The current zoning allows for a maximum of eight stories for this site which is located at 432-438 East 14th Street. When the project was first announced towards the end of 2014, it was set to be an eight-story building with 114 apartments targeted towards millenials.
But once the post office building was demolished, and Benenson Capital Partners and Mack Real Estate Group started work at the site, construction costs escalated due to the soil and groundwater at the property, according to DNAinfo.
They changed course and instead decided to erect a 12-story building that would bring 155 apartments (31 affordable units) to the East Village. Local residents were not happy and said the project was totally out of context with the neighborhood. Over 300 letters from residents made their way to the Board of Standards and Appeals, where the developers were seeking a zoning variance for their project. The Board seemed to agree with the residents’s assessment earlier this year.

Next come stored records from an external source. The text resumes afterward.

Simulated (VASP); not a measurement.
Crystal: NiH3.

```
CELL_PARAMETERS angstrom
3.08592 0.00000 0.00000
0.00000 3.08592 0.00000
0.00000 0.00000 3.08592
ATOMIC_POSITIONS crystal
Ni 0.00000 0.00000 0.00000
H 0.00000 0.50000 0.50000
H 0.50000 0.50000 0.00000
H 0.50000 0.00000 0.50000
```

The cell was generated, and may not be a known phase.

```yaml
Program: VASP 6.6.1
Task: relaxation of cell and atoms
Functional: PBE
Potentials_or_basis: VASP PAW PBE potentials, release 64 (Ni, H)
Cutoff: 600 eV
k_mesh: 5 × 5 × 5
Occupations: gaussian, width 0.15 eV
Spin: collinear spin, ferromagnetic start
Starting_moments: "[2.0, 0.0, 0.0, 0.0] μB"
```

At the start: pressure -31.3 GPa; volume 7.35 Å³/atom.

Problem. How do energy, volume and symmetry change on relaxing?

Now the developers have decided to scale it down a little and build a nine-story building with 130 apartments—26 of which would be affordable units. That’s only a floor higher than the zoning allows, and the developers say the nine-story part of the structure will front on East 14th Street, whereas the section overlooking East 13th Street would be eight stories tall.
The developers had pointed to taller buildings in Stuyvesant Town to justify the height of their building. Local residents are still unhappy, according to DNAinfo, and said using Stuyvesant Town as an example was unfair. The BSA will hear this proposal on March 28.